A long list of papers by the authors of the present article during the last ten years studies the relationship between the above maps \(\pi\) and \(\text{Spec}^{\diamond}(\pi)\). Here, they consider the case in which \(\pi : M \rightarrow N\) is a semialgebraic branched covering. Consider a map \(\pi : X \rightarrow Y\). It is a finite quasi-covering if it is separated, open, closed, surjective, and its fibers are finite. Then, the branching locus of \(\pi\) is the set \(\mathcal{B}_{\pi}\) of points in \(X\) at which \(\pi\) is not a local homeomorphism. The ramification set of \(\pi\) is \(\pi (\mathcal{B}_{\pi}) = \mathcal{R}_{\pi}\), and the regular locus of \(\pi\), \(X_{\text{reg}}\), is \(X \setminus \pi^{-1}(R_{\pi})\).
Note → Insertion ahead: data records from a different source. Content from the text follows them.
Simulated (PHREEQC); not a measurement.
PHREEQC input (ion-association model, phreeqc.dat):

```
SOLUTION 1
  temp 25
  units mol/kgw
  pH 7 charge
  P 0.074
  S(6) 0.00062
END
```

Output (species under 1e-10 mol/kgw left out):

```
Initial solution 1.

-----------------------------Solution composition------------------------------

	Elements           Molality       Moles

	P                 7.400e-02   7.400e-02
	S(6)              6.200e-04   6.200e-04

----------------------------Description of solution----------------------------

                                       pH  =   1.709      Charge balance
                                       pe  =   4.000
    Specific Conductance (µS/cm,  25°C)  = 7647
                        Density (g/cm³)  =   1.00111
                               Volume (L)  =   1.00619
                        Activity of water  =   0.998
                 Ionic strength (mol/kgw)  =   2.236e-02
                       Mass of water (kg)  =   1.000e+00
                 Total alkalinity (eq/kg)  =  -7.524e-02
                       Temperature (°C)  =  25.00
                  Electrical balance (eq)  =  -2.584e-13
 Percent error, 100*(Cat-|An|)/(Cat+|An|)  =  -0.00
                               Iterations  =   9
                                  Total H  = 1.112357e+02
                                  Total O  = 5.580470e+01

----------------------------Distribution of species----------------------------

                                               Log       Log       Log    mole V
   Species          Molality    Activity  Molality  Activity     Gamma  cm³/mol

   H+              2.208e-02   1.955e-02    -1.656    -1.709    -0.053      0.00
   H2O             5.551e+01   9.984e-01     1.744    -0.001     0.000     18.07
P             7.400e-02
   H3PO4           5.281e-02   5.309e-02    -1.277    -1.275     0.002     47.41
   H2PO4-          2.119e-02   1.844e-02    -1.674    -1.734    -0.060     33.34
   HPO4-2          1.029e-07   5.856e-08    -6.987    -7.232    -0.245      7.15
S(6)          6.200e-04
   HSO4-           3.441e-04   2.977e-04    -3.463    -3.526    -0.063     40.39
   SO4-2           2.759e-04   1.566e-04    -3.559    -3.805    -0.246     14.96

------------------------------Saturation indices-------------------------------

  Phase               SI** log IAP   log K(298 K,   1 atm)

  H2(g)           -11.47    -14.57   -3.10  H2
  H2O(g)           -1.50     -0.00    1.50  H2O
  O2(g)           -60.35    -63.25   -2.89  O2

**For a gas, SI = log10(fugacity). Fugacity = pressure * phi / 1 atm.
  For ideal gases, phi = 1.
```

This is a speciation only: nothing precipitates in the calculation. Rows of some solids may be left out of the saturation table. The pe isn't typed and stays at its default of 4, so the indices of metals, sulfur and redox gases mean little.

The authors state Definition 2.11, according to which \(\pi\) is a branched covering if \(X_{\text{reg}}\) is dense in \(X\) and each \(y \in Y\) admits a so-called special neighborhood, which they also define in Section 2 of the paper. This specific definition of branched covering is made in the article in order to avoid anomalous cases as shown in Example 2.26. In these conditions, the main Theorem 1.1 of the paper is the following:
Let \(\pi : M \rightarrow N\) be a semialgebraic map. Then, \(\pi\) is a branched covering if and only if \(\text{Spec}^{\diamond}(\pi)\) is a branched covering, if and only if \(\beta^{\diamond} (\pi)\) is a branched covering. In that case, \(\mathcal{B}_{\text{Spec}^{\diamond}(\pi)} = \text{Cl}_{\text{Spec}^{\diamond}(M)}(\mathcal{B}_{\pi})\), \(\mathcal{B}_{\beta^{\diamond}(\pi)} = \text{Cl}_{\beta^{\diamond}(M)}(\mathcal{B}_{\pi})\), \(\mathcal{R}_{\text{Spec}^{\diamond}(\pi)} = \text{Cl}_{\text{Spec}^{\diamond}(N)}(\mathcal{R}_{\pi})\), \(\mathcal{R}_{\beta^{\diamond}(\pi)} = \text{Cl}_{\beta^{\diamond}(N)}(\mathcal{R}_{\pi})\), where \(\text{Cl}_X(A)\) stands for the closure of \(A\) in \(X\).
The other main goal of the article is to study the collapsing set of the spectral map \(\text{Spec}^{\diamond}(\pi)\) when \(\pi\) is a \(d\)-branched covering, that is to say, a branched covering such that the fibers of the points outside \(\mathcal{R}_{\pi}\) have constant cardinality \(d\). The collapsing set \(\mathcal{C}_{\pi}\) of \(\pi\) is defined as the set of points such that the fiber \(\pi^{-1}(\pi(x))\) is a singleton. Then, the authors study \(\mathcal{C}_{\text{Spec}^{\diamond}(\pi)}\) and \(\mathcal{C}_{\beta^{\diamond}(\pi)}\). In order to do that, a map \(\mu ^{\diamond} : \mathcal{S} ^{\diamond} (M) \rightarrow \mathcal{S} ^{\diamond} (N)\) is defined in Section 4 (Definition 4.1). The result is Theorem 1.2, according to which, given a semialgebraic \(d\)-branched covering \(\pi : M \rightarrow N\), then \(\mathcal{C}_{\text{Spec}^{\diamond}(\pi)}\) is the set of prime ideals of \(\mathcal{S}^{\diamond} (M)\) containing \(\text{ker}(\mu ^{\diamond})\), and it equals \(\text{Cl}_{\text{Spec}^{\diamond}(M)}(\mathcal{C}_{\pi})\), and \(\mathcal{C}_{\beta^{\diamond}(\pi)}\) is the set of maximal ideals of \(\mathcal{S}^{\diamond} (M)\) containing \(\text{ker}(\mu ^{\diamond})\), and it equals \(\text{Cl}_{\beta^{\diamond}(M)}(\mathcal{C}_{\pi}).\)
Section 2 of the paper is devoted to define and study branched coverings, and Section 3 to analyze the properties of spectral maps associated to quasi-finite coverings and branched coverings. Then, the proof of Theorem 1.2 is developed in Section 4, and that of Theorem 1.1 in Section 5. Finally, an example is detailed in an Appendix at the end of the paper. It is worth to note that the article is very carefully written, and its introduction is very enlightening both on the state-of-the-art, and on the purpose and procedures of the work.